It’s a voice that I have been at war with for years. It’s a voice that kept me in an unhappy and unhealthy relationship far longer than I should have been, because I was afraid of being alone.
I spent many dark nights having conversations with this subconscious fear, because I’d thought that accepting any old love was better than not having any at all.
But that’s the thing about our fears—eventually we must face them, whether we want to or not.
At some point, between the times I spent on my knees crying and letting my face be warmed by the brilliant sun, I made the choice to leave where I was—not because I could see where I would end up, but because staying became impossible.
It didn’t matter if I was alone anymore, as long as I was happy.
When I left my relationship, I didn’t even know what would make me happy—but I took small steps in the direction of whatever made me smile. I stumbled at times and played with situations that I should have stayed far away from, because I still needed attention to feel worthy.
I still needed someone else to make me smile.

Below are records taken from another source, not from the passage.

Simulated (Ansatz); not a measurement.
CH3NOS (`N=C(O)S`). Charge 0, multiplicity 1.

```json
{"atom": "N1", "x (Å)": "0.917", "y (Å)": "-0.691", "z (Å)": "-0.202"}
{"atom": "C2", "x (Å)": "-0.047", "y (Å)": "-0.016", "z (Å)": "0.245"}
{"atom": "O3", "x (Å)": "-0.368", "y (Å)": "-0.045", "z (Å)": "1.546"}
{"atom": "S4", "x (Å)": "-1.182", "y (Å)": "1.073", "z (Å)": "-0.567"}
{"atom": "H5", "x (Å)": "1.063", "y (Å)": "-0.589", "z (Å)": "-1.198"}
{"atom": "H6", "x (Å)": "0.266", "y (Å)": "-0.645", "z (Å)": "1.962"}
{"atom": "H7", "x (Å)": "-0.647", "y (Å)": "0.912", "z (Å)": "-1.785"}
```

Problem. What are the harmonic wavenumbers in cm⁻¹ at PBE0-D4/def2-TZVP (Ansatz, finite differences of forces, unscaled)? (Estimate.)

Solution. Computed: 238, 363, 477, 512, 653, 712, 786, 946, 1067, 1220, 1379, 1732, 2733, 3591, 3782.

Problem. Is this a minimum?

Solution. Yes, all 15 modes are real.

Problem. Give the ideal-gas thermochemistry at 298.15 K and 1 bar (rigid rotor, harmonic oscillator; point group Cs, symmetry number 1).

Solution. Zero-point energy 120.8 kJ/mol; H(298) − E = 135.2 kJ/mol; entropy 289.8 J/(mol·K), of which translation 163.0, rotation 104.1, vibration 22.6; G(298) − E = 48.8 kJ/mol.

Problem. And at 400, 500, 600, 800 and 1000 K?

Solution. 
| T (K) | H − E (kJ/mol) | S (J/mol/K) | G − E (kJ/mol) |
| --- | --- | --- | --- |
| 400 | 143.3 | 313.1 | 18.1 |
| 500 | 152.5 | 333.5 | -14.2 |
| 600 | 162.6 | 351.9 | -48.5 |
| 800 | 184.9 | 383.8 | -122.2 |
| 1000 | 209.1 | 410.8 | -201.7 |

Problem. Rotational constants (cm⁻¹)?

Yet even when I was covered in the residue of discontentment and lay down to bed each evening, the only thing that I wanted was someone there with me.
I didn’t want artificial attention, drama or sex—I wanted love.
Yet because I still hadn’t fallen in true love with myself, it remained just out of my reach—and it seemed the more I tried to grasp a hold of it, the farther it slipped away from me.
And the voice would still whisper—what if I am alone forever?